The cat fights between her and on-again, off-again designer boyfriend Lloyd Klein have kept Page Six scribes — and the courts — busy for years.
One spat involved his being clawed and slashed with scissors, leading to the Catwoman’s December 2016 arrest for assault.
A couple of years before that, she rented a Beverly Hills bungalow for $15,000 a month, only to be sued for $178,000 in back rent and damages.
Her own “cat condo” on the 51st floor of Trump World Tower went on the market in January for $12,950,000.
JINGLE HELL
Back when he headed Saloman Brothers in the ’80s, John Gutfreund and his wife, Susan, battled often with their neighbors at the ritzy River House.
One of the most colorful rows, as Page Six reported it in December 1982, involved the 22-foot, 500-pound Douglas fir that was the centerpiece of the couple’s holiday party.
The tree, too big for the service elevator, was hoisted up the side of the building, a procedure that involved hauling it across the rooftop terrace of Joan and Robert Postel who, Page Six noted, weren’t on the Gutfreunds’ guest list.
So began a series of suits and countersuits.
The Page reported that after a process server left papers with the Gutfreunds’ maid, someone yelled, “I told you not to answer the door!”
Peace returned two Christmases later, Page Six acknowledged, when the Gutfreunds decamped from Sutton Place to Park Avenue.
The couple also had a place in Paris. En route one day in January 1988, Susan was spotted about to board the Concorde with her entourage: baby son, his nanny, a private secretary and a personal travel agent, who held their tickets. Air France gave her a private waiting room, Page Six reported, “so she wouldn’t have to mix with the hoi polloi that usually rides the Concorde.”
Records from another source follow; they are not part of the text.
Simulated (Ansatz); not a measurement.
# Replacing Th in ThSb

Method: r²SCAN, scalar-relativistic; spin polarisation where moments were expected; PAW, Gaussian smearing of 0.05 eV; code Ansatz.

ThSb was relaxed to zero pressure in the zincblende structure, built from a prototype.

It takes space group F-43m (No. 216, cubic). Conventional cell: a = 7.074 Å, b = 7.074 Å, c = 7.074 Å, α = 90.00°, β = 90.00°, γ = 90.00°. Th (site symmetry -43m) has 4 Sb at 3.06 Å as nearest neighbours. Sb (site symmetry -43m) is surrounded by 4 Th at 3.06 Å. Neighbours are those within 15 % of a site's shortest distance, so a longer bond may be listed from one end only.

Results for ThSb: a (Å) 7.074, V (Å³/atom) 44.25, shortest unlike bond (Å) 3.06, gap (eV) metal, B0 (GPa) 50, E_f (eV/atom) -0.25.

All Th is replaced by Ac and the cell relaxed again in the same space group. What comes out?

By 1991, Gutfreund was swept up in a major financial scandal and forced to resign. He passed away in 2016.
GENTLEMEN BOXERS
May 1988 saw the battle of the international playboys — and Steve Dunleavy, Page Six’s editor at the time, was sitting ringside, chronicling every blow.
The opponents were Italy’s Count Roffredo Gaetani Lovatelli and Greece’s Taki Theodoracopoulus, transatlantic gossip columnist.
For charity’s sake, the two friends laced up their Everlast gloves for a bout at the East Side’s St. Agnes High School.
Among those cheering them on were Claus von Bulow and his “beautiful mistress,” Andrea Reynolds, Frank Shields (father of Brooke) and what Dunleavy described as several socialites who, having never attended a boxing match before, “clapped their hands to the jangle and jingle of Tiffany bracelets.”
After three rounds — and a solid right shot to his opponent’s ear — Lovatelli was announced the winner.
Gracefully, Ivana Trump’s future boyfriend declared the match a draw.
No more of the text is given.